Posted on November 20, 2015

Earlier this week, the Pennsylvania Supreme Court released its long-awaited decision in a case presenting the issue of whether a post-employment non-compete agreement for which the employer gave no actual consideration would still be enforced under Pennsylvania law.  Specifically, the Court considered whether such an agreement would be valid under a statutory provision that allows courts to enforce contracts that lack consideration if the signer expresses an “intent to be legally bound.”  The Court said that, because non-compete agreements restrain trade and are disfavored by law, more than just a bare recital is necessary for such agreements to be enforceable when signed by existing employees.

The case, Socko v. Mid-Atlantic of CPA, Inc., Case No. 142 MAP 2014 (2015), involved an outside salesman for basement waterproofing company Mid-Atlantic of CPA, Inc. (“Mid-Atlantic”).  During his employment at Mid-Atlantic, David Socko (“Socko”) signed a non-compete agreement to replace one that he had signed when he was initially hired.  The new non-compete agreement contained language stating it superseded all prior agreements.  Mid-Atlantic did not give Socko any consideration for the new non-compete agreement, other than allowing him to remain employed, but the contract did contain language stating that both parties “intend to be legally bound” by the restrictive covenants.

In legal terms, “consideration” is something of value that each party to an agreement gives to the other to make the contract binding.  Every contract requires that both parties provide consideration, however, courts generally will not review the adequacy of such consideration.  This practice gave rise to the metaphor that all the consideration required for a contract to be valid is a peppercorn, something of nominal value used only to satisfy the minimum requirements for the creation of a legal contract.  Pennsylvania has had a statute in effect since the 1930’s that rules any contract cannot be declared invalid based upon a lack of consideration when the parties express an “intent to be legally bound” in the contract.  That statute is one reason that language is seen in many contracts.

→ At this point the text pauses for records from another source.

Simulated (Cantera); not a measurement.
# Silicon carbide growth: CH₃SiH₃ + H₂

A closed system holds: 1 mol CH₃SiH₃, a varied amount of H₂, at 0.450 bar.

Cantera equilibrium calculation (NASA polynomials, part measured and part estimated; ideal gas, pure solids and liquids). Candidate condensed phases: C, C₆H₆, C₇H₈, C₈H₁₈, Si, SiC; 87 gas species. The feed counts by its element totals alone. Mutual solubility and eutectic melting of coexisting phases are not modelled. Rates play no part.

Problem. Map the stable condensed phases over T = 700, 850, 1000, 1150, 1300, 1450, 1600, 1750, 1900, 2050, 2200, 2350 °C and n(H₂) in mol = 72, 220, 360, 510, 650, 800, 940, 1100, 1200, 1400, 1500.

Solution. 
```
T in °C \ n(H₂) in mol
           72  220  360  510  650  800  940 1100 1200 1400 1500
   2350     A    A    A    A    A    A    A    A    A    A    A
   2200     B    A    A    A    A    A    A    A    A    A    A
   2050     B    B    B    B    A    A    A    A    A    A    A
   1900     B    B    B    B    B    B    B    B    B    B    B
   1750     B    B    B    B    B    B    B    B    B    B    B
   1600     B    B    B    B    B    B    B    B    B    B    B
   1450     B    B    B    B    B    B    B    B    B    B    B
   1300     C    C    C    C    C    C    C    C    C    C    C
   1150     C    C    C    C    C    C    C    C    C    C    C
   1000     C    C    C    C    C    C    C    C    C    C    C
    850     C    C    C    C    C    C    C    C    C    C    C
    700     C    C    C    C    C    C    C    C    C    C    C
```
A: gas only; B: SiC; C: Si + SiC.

Socko resigned from Mid-Atlantic and went to work for a competitor within the territory covered by the Mid-Atlantic non-compete agreement.  Mid-Atlantic found out and notified Socko’s new employer that he was subject to a non-compete.  Apparently not wanting a fight, Socko’s new employer fired him.  Socko then filed a lawsuit against Mid-Atlantic to declare the non-compete unenforceable as against public policy (a legal reason courts will set aside some contracts), on the grounds that Mid-Atlantic did not give him anything of real value in exchange for signing it.  Socko claimed that since he was given nothing, he should not be bound by the covenant not to compete.  Mid-Atlantic took the position that the aforementioned Pennsylvania statute nonetheless bound Socko, even without any exchange of consideration, because the contract recited their “intent to be legally bound.”  The issue for the Supreme Court was whether that language, by itself, was enough to hold an employee to a non-compete agreement.  The Court said it was not.

The decision is significant because the Court opened the door to allowing employees to challenge enforcement of non-compete agreements that were signed when they got nothing of real value in exchange for it.  The Court’s opinion keeps with a long history of legal decisions in Pennsylvania generally hostile to non-compete agreements because they restrain free trade.  The Court agreed that continued employment is not enough, and the consideration must be both “new” and “valuable” or it won’t count.  This means that, to be valid, the non-compete must either be given in exchange for a job (at the time of hire), or in exchange for some significant change in employment status – like a promotion, a raise, a bonus, or something significantly beneficial to the employee.  No longer will Pennsylvania employers be able to slide new or amended non-compete agreements in front of their existing employees and presume their enforceability just because they recite an “intent to be legally bound.”

This also means that if you are an employer that uses non-compete agreements subject to Pennsylvania law, all of them need to be immediately reviewed to determine whether they are still valid. If those agreements did not include an exchange of value between employer and employee, then they won’t be enforced no matter how much “intent to be legally bound” language they include.  If an employer is not in a position to make status changes as consideration, then in all likelihood, bonuses will be required to bind the employees to such restrictive covenants.

This case also draws a stark contrast to the law in other states, like Ohio, where continued employment has been considered valid consideration for a non-compete agreement for years.  This is an example of where an agreement may be valid in one state, but not another, and so choice of law terms in such contracts can be very important. It also means that if you have questions regarding a specific non-compete agreement, you should have that reviewed by experienced legal counsel before just presuming it is either valid or not-valid.  If you have questions regarding the non-compete agreements, or any other aspect of Ohio or Pennsylvania labor law, please contact Todd Harpst or Nick Horrigan, at Harpst Ross, Ltd. – Business Lawyers for the Construction Industry®, at (330) 983-9971 or tharpst@harpstross.com or nhorrigan@harpstross.com.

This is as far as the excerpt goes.